Nearly five years into my time in this province, one of my biggest failings has been that I don't go out and enjoy the outdoors as much as I should.
I'm no homebody recluse—my wife and I get out for walks in our neighbourhood or the odd lake swim when the beaches aren't entirely overloaded, and I've received some ski and downhill biking instruction (as covered in past Pique features)—but hearing about my colleagues' weekend exploits or even perusing social media and seeing some of the beautiful sights, I can't help but feel like I'm leaving some adventure on the table.
Part of it comes down to my prairie upbringing: the highest elevations in Winnipeg are old mounds of trash, so let's just say the muscles I need to haul myself up a mountain are, for lack of a better term, undeveloped.
And sure, I've slept in a tent plenty, but it was almost exclusively at a music festival and, to be frank, it didn't take incredible navigation skills to rediscover home because it was where I left my two-four. There also wasn't the pervasive threat of wildlife snatching your meals—or, worse, thinking you were one.

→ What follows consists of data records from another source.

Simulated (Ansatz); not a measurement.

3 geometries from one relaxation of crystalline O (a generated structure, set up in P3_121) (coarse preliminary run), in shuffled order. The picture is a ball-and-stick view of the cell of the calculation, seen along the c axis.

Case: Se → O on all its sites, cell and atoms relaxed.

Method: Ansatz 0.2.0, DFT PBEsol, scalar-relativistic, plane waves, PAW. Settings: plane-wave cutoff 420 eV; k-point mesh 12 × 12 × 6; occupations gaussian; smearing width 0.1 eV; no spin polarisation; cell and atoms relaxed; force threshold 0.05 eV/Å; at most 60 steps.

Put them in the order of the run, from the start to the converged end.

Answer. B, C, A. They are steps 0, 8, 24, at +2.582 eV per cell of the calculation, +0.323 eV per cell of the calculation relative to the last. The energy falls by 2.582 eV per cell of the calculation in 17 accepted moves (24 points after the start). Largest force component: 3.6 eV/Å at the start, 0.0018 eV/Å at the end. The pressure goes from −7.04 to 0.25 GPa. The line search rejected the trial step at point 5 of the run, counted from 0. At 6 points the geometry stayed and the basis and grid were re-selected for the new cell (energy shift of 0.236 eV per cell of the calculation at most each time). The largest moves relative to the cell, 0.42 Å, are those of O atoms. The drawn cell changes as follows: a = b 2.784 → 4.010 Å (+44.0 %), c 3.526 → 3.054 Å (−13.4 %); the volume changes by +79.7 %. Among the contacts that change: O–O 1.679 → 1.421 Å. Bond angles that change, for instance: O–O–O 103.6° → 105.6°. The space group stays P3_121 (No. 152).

However, on Labour Day, I cast excuses aside as my wife and I attempted our first (!) successful trip to Joffre Lakes Provincial Park. (We'd tried to go one offseason weekend a couple years ago, but even though there was no snow and ice on the ground in town, we were absolutely not dressed properly when we arrived at the park.)
I admittedly had my doubts about going on not only a weekend, but a long weekend, no less. Still, it was the last day of the weekend, so hopefully, those interested in the trek had already gone.
We took no chances, setting our alarms earlier than we ever had on any prior holiday Monday, grabbed a coffee and muffin for the road, and were in the parking lot minutes after 8 a.m. In my mind, securing a spot in the main lot provided a dopamine rush equivalent to scrambling half-a-kilometre up into the wilderness.
After applying some sunscreen and making sure our packs had everything we needed, the two of us set off. After a gruelling five-minute trek, we made it to the first lake and, knowing this was a mere preview of what was in store, eagerly started the ascent to the Middle and Upper lakes, rather than give in to the legend of city folk, who hit only the Lower Lake, aware their Instagram followers won't know the difference.
It didn't take long before we realized we weren't in Kansas anymore (hey, for all intents and purposes, the phrase works).
"It's going to be another hour of this?!" we collectively gasped, gazing at the incline ahead of us.
Still, we made the point just to take small bites, even if it meant several seniors, regardless of their apparent fitness levels, pushed past us, reinforcing that it is, in fact, a novice-level expedition.
Getting to the Middle Lake was an absolute revelation, with a jewelled colour that words can't aptly describe. Looking at this natural beauty, it's understandable why so many people drive for hours, navigate/create chaos, and exert themselves to see it.
Neither of us love being in crowds, so it was a bit anxiety-inducing to traverse through the crowds lined up for the selfie log.
Admittedly not sure if we'd initially press on to the third lake, we'd gained the confidence to continue, reckoning that if we could take on the inclines that we already had, what was a bit more? Welp, the scrambling required by the rocky portions in that section of trail were certainly a challenge, but ultimately, weren't anything we couldn't handle.
After making it to the Upper Lake, we managed to find a relatively secluded spot to have our sandwiches and watermelon, and we even had a couple whiskey jacks say hello.
The hike down was, well, somewhat better, though descents are low-key challenging when you're getting help from gravity but don't want ALL the help.
Though we're both still sore days later, we're both eager to get out there and perhaps even try to sneak in another day adventure before the snow falls.